Goldman Sachs issued a report stating that Tencent (00700.HK) delivered robust third-quarter results, with revenue growing at its fastest pace in four years and adjusted operating profit showing steady growth. This reinforces the firm's positive view on the company due to its unique WeChat ecosystem and global gaming assets, which provide diverse monetization levers to help drive compounded earnings growth through macroeconomic cycles.
The firm continues to believe that Tencent is one of the best-positioned companies in China’s internet sector to benefit from the ongoing application of AI, with its two main revenue streams—gaming and marketing services—maintaining over 20% year-on-year growth for three consecutive quarters. The firm has raised its revenue forecasts for 2025 to 2027 by 0-1% to reflect the improved sustainability of growth in gaming, marketing services, and financial/enterprise services driven by the continued adoption of AI. It has also slightly adjusted its net profit forecasts for 2025 to 2027 by -1% to 0%, as strong revenue growth was partially offset by increased expenses related to AI-related computing power leasing, marketing costs for AI-native applications, and R&D expenditures for AI projects. The target price remains at HKD 770.

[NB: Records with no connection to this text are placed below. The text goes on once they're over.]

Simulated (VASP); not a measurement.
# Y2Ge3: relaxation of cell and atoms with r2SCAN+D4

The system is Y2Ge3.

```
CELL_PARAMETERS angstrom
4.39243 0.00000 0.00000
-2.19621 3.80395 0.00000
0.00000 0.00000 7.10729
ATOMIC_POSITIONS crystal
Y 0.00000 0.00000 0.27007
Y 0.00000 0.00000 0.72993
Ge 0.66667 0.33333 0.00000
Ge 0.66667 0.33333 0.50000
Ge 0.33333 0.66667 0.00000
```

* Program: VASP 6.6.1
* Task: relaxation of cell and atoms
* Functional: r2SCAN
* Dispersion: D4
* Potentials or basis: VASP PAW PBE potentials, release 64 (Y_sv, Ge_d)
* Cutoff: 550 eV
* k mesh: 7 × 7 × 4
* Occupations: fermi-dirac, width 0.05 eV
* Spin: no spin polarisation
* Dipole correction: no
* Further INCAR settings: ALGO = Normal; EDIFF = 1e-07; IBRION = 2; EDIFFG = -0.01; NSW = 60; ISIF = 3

The firm has revised downward its projections for Tencent’s capital expenditures in 2025 and 2026 to RMB 80 billion and RMB 100 billion (from RMB 100 billion/RMB 117 billion), reflecting the company’s shift toward renting more computing power (increased OPEX, reduced CAPEX) amid restricted external chip supplies. Management stated that GPU capacity is sufficient to meet internal needs.